A DAY ON THE TILES
Greg Bearup gets the inside story on the Sydney Opera House
Dawn is looming as I make way down Sydney’s Macquarie Street towards the harbour. On my left is the building known as the Toaster; in the hotly contested field for Sydney’s Most Loathed Building, it’s a frontrunner. Before its construction, Sydney spruiker Alan Jones was a fervent critic. “It’s a monstrosity,” he thundered. The developers, of course, got their way and Jonesy then bought a $10 million flat, high up and with fabulous views in No 1 Monstrosity.
On the other side of that is Circular Quay, the birth ward of white settlement. It should be one of the city’s most loved spaces. It’s not. The Cahill Expressway divides the city from the harbour, like a Trumpian wall. Below that, on the waterfront, is where former NSW minister, now inmate, Eddie Obeid secretly and corruptly held the leases on a clutch of government-owned cafes. Eddie’s Eats were turgid but still hugely profitable because of the immense foot traffic. Converting public assets into private wealth is a Sydney specialty.
Then those sails come fully into view and all other thoughts are abandoned. A jogger sweeps past me, slows to a walk, then halts, hands on his hips in wonder. “It is one of the indisputable masterpieces of human creativity,” UNESCO says. “Not only in the 20th century but in the history of humankind.” It is truly breathtaking. No matter how many times you may jog past it or view it from the bridge, the wonder never ceases. Today, it’s 45 years since it opened and it’s forever stunningly modern.
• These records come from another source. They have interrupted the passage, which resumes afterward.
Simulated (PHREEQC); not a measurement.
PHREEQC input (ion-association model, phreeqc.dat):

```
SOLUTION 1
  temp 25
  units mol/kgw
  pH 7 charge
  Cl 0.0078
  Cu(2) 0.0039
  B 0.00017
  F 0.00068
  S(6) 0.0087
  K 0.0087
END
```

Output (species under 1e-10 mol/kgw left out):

Possibly the most wondrous aspect was that it was built at all, on this spot, in this city. As author Helen Pitt recounts in her recently published book The House, the architect who finished the project, Peter Hall, reckoned Sydney had a far greater chance of getting something “resembling a Leagues Club than a piece of monumental sculpture on Bennelong Point”.
Today I am being afforded a rare privilege, the chance to crawl around the innards of this monumental sculpture and up on to the top of those famous sails. My guide for the day is Dean Jakubowski, a former carpenter who is now the house’s building operations manager. He’s like a jockey handed the reins of Winx; he still can’t quite believe he got this ride. It’s his 10th year in the saddle.
The men who built the Opera House walked around it in gumboots and Dunlop Volleys and with durries hanging from their bottom lips. I had to complete an hour-long physiotherapy assessment a couple of days before I’m strapped into a safety harness, and with appropriate footwear, for the journey.
As we wander around the building, Jakubowski tells me he is constantly amazed by its beauty, the quality of the workmanship and the attention to detail. Recently he employed a team of tradesmen to abseil the entire building, tapping the 1,556,006 tiles, looking for ones that were loose. They found 12.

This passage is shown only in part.